EVENT PREVIEW
John Hodgman. 8 p.m., Sept. 6. 8 p.m. $25. Erikson Clock, 364 Nelson St. S.W., Atlanta. 404-441-9187, facebook.com/EriksonClock
Comedian John Hodgman predicted the end of the world in his book of fake trivia, 2012’s “That Is All.” He was clearly wrong about our demise, but the fact that he, as he puts it, “was not saved from middle age by the apocalypse,” led him to develop new material for a stand-up comedy routine, making for the most personal comedy set Hodgman has tackled.

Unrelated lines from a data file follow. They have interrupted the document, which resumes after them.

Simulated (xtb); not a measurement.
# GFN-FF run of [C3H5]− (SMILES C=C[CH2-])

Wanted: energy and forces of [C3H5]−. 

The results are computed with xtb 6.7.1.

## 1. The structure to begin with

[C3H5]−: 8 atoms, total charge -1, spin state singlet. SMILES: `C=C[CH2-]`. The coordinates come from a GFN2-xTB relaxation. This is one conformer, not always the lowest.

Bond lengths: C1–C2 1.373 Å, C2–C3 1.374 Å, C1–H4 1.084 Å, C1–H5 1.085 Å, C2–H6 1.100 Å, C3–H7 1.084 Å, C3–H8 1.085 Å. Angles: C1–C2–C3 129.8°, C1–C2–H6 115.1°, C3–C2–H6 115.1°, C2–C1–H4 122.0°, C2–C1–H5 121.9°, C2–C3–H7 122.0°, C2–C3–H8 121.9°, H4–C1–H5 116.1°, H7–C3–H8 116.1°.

“The show opens with me literally disrobing,” Hodgman says. “I don’t get naked, but I take off a lot of various guises and disguises that I’ve worn over the course of my career, whether that’s an insane author of fake history or the Resident Expert or the Deranged Millionaire from (the Comedy Central TV show) “The Daily Show” or the PC from the Apple ad. I really strip down to what’s left when the world doesn’t end — and that’s just me.”
Hodgman brings his acerbic brand of humor to Atlanta Sept. 6 for a show at Erickson Clock. He talked to us from Maine about developing his act, his close encounter with Robin Williams and waiting for late-night phone calls from NPR’s Ira Glass.
You’ve appeared in Atlanta several times. What’s your impression of the city as a performer?
Georgia has always been a very hospitable place to perform. Atlanta’s a city that I know somewhat well because my wife grew up there. Her father and stepmother live there and we’ve visited.
It’s a very young and smart city, let me put it that way. And a media savvy city, because it has become the Hollywood of the American South with all the filming that’s going on there. It’s a very interesting place to visit and to perform in.
Can you tease your stand-up show? Is it stuff we’ve seen from you before or mostly new material?
I realized as I went into last year that if I write another book, that I don’t know what it would be. But I have been very much enjoying performing on stage more than almost anything else. And traveling through Atlanta with (“The Daily Show” correspondent) Al Madrigal in particular gave me a new taste for and a new experience for doing real stand-up comedy. That is to say, getting up there and performing material that was not designed to be anywhere else, not designed to be in a book or an episode of “The Daily Show” but was designed to be revealed to the audience in that moment live and onstage, and to find material in that room as well, that is perhaps the most energizing kind of writing that I’ve done.
After Robin Williams died, you tweeted, “Every time I hear a siren I still say ‘that’s my ride.’ Thank you Robin Williams. I wish your ride had not arrived.” You also mentioned that you had the opportunity to meet him but didn’t. Can you tell that story?
I had spoken at the TED conference in 2008 and Robin Williams was there. I was in a room, in a reception and I was eating as many pigs-in-blankets as I could out of sheer disbelief that I was in that room. And Robin Williams was over in a corner doing his incredibly accurate Robin Williams impersonation. I mean, he was just being really funny for a bunch of people. He loved any audience just as much as he hated not having an audience, that was what he despaired. And part of the reason I didn’t go over to say hello was that I was shy. Part of it was that I still didn’t understand how I had ended up in that room, on television, involved in a comedy community I had always appreciated merely as a consumer for many years. And then part of it was something I’ve realized since I’ve tweeted that — which is that I thought he would always be there, you know?
You did a funny cameo on “Parks and Recreation” earlier this year where you played August Clementine, host of an NPR-like radio show. Did your NPR buddies weigh in on your performance?
No one mentioned it. I did not get a middle of the night drunken call from (“This American Life” host) Ira Glass cursing me out. (“Radiolab” host) Jad Abrumad did not get mad at me. I do think that I and (actor) Dan Castellaneta had a little bit of a Jad Abumrad-Robert Krulwich Radiolab vibe.